Kaii Higashiyama

In this Japanese name, the family name is "Higashiyama".

Higashiyama Kaii (東山 魁夷 July 8, 1908 - May 6, 1999) was a Japanese artist.

Life

Higashiyama Kaii was born in Yokohama, to parents Kosuke and Higashiyama Kaii. He was given the name Shinkichi, but later changed this to Kaii. He lived from 3 years old to 18 in Kobe.

In 1926 he graduated from Hyogo Prefectural Hyogo High School and entered the Nihon-ga department of Tokyo School of Fine Arts (currently Tokyo National University of Fine Arts and Music), and graduated with commendation in 1931. In 1940 Higashiyama married Sumi Kawasaki.

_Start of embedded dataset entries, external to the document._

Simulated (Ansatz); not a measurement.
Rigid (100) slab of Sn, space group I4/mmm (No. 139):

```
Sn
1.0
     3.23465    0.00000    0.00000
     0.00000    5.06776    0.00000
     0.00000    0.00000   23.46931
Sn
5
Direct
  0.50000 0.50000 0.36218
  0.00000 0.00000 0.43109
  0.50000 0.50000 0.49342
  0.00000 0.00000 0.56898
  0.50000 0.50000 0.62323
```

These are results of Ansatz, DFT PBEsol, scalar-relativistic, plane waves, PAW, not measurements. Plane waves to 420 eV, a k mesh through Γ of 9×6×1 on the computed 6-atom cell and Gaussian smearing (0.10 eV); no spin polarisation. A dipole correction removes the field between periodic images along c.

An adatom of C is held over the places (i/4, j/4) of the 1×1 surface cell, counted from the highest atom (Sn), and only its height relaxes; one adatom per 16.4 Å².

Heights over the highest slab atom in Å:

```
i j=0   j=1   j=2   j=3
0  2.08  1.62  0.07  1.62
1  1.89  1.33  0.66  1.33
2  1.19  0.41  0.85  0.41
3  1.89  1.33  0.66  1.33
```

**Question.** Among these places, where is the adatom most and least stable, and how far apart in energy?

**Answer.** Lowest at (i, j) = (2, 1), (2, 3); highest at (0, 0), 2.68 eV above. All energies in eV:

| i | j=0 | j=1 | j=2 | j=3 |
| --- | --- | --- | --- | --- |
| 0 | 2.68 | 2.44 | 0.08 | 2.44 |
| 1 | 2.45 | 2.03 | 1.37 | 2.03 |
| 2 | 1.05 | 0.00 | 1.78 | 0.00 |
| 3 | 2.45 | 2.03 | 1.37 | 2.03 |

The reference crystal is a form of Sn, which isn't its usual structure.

In July 1945, Higashiyama was drafted into the army and received anti-tank training. He was demobilized later that year. Higashiyama spent a lot of time travelling, mostly in Japan and China, but also made several trips to Europe. In 1933, he studied German at the Berlin University and in 1962 he travelled around the Nordic countries.

Artistic career

In 1947, Higashiyama received the special prize at "Nitten," the largest competition art exhibition in Japan. This led him to pursue seeking his own style, later found as a landscape is his major motif. In 1950, he exhibited a painting "the road," in which his simplicity was well recognized. He traveled Scandinavian countries, Germany, Austria, and China, and drew many works themed the sceneries of these countries.

Awards

Murals

In 1953, Higashiyama was selected to paint 27 fusama-e murals for a Japanese House, called Shofuso, which was being constructed in Nagoya in 1953 for an exhibition at the Museum of Modern Art in New York. Higashiyama, who had been a classmate of architect Junzo Yoshimura, was chosen above a number of other well-known Japanese painters such as Maeda Seison and Yokoyama Taikan, to paint mountain scenes with black ink on the fusuma and the tokonoma alcove. Shofuso Japanese House was moved to Philadelphia in 1958 where the murals were on view until they were destroyed by vandals in 1974. In 1960, Higashiyama painted a large mural entitled ”Sun, Moon, and The Four Seasons”, at the Tōgū Palace of the Crown Prince. A second royal commission followed, resulting in the Imperial Palace's 1968 mural, “Tide at Daybreak.”

Higashiyama also painted several murals of Japanese and Chinese landscapes, for the Tōshōdai-ji temple, completed in 1975 and 1980.